Your site provides an excellent list of short story contests. It is very interesting and shows the variety of contests available. I'm inspired to consider trying my hand.

In general, do contests take rights of the piece that is submitted? Or can you generalize?


ANSWER:

John, whenever a publisher of any sort makes your work public, they make some form of publication rights agreement with you--this is to protect you both.

The rights agreement specifies where you have agreed to have your work displayed, and ensures that it will not be used in a way you did not authorize.

It also protects the publisher should an author later claim that he did not authorize the use of the work, or 
should she try to sell the same rights to someone else.

So don't think of anyone "taking" your rights. Rights are a protective agreement between author and publisher about who may distribute the work and where it may be used.

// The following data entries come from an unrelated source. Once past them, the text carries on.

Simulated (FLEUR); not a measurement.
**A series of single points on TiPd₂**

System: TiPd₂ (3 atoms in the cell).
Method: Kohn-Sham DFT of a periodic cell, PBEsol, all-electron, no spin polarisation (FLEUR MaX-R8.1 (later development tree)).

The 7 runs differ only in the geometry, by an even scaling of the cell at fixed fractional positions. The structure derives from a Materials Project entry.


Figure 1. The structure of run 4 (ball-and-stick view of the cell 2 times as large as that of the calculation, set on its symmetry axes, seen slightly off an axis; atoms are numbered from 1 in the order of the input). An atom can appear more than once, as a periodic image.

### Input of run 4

A contest will only need a rights agreement with you if they make your work public. They will assume that the purpose of entering the contest is to gain exposure for your work, and will provide a rights agreement only if you win and they need one.

In publishing online, you generally need to provide exclusive online rights to the publisher because when material on a web site is duplicated elsewhere, search engines may penalize the site and rank it lower.

This doesn't apply to everything, of course, with news stories being an obvious exception, but for story sites it is generally true.

Also, even after you agree to certain rights, you can ask for them back if the publisher is not using them.

I recently asked Plume to return the US rights to my novel Burning Ground, for example, as they were no longer making the book available, and I'd like to make an electronic copy for distribution in the US.

You may also approach publishers for exceptions. For example, after I published Vanessa Woolf-Hoyle's story "The Woman Under the Thames" in Page Forty-Seven, the London print magazine Litro noticed it and contacted her.

They wanted to also publish it, but only if they could include it in their online magazine. When she contacted me to ask if that would be all right, I agreed. Most publishers likely would, provided some time had elapsed between the initial publication and the request.